The first Lockheed Martin-built next generation GPS III satellite has been launched in a demonstration of the potentials of new technology and capabilities in the GPS constellation.
The satellite was launched by the US Air Force from Cape Canaveral Air Force Station, Florida, aboard a SpaceX Falcon 9 rocket in late December. Following the successfully launch, engineers and operators from ground control were able to communicate with the satellite. US Air Force and company engineers declared satellite control signal acquisition and rocket booster separation approximately 119 minutes after GPS III SV01’s launch.
The GPS III Space Vehicle 01 is now receiving and responding to commands from Lockheed Martin’s Launch and Checkout Center at the company’s Denver facility.

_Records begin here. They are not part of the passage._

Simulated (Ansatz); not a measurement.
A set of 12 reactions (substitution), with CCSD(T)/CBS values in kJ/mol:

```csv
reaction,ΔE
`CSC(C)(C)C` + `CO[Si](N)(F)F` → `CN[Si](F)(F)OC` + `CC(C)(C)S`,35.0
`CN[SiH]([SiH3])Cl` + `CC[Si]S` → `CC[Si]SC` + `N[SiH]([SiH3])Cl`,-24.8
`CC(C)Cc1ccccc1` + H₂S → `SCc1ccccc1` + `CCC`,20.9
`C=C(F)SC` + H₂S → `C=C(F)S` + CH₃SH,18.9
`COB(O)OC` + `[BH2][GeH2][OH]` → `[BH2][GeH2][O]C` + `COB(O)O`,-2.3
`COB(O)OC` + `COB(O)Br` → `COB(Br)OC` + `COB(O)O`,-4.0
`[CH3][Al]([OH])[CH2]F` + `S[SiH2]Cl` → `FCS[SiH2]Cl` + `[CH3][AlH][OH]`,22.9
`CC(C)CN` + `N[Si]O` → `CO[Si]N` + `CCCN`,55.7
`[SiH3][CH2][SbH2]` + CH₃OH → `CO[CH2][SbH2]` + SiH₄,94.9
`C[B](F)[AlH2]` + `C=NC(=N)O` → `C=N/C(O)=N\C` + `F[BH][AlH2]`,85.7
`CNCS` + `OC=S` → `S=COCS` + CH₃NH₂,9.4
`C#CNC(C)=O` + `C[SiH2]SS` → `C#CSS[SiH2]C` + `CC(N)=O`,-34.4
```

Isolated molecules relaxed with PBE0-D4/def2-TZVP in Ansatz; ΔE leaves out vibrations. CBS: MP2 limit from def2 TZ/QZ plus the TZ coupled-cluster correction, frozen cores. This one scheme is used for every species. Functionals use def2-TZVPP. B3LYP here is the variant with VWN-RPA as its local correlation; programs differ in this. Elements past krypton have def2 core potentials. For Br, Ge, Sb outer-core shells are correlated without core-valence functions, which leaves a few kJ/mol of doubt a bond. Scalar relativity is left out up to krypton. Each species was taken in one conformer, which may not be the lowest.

“In the coming days, GPS III SV01 will use its liquid apogee engines to climb into its operational orbit about 12,550 miles above the earth,” said Johnathon Caldwell, Lockheed Martin’s vice president for navigation systems.
“We will then send it commands to deploy its solar arrays and antennas, and begin on-orbit checkout and tests, including extensive signals testing with our advanced navigation payload provided by Harris Corporation.”
GPS III SV01 is the first of an entirely new, next generation GPS satellite designed to modernise the GPS constellation. It is expected that spacecraft life will extend to 15 years, 25 percent longer than any of the GPS satellites on-orbit today. GPS III’s new L1C civil signal will also make it the first GPS satellite broadcasting a compatible signal with other international global navigation satellite systems, like Europe’s Galileo, improving connectivity for civilian users.
Once operational, GPS III SV01 will join the 31 satellite strong GPS constellation, which provides positioning, navigation and timing services to more than four billion civil, commercial and military users.
Lockheed Martin developed GPS III and manufactured GPS III SV01 at its GPS III Processing Facility near Denver. GPS III SV01 is the first of 10 GPS III satellites originally ordered by the US Air Force. GPS III SV03-08 are now in various stages of assembly and test.
Air Force and Lockheed Martin engineers are controlling GPS III SV01’s launch and checkout test using elements of the GPS Next Generation Operational Control System (OCX) Block 0. Satellite control and operations are expected to shift to the US Air Force’s current Operational Control Segment when GPS III Contingency Operations upgrades are fully implemented later this year.
“This is the Air Force’s first GPS III, so we are excited to begin on-orbit test and demonstrate its capabilities,” Caldwell said. “By this time next year, we expect to also have a second GPS III on orbit and users should be receiving signals from this first satellite.”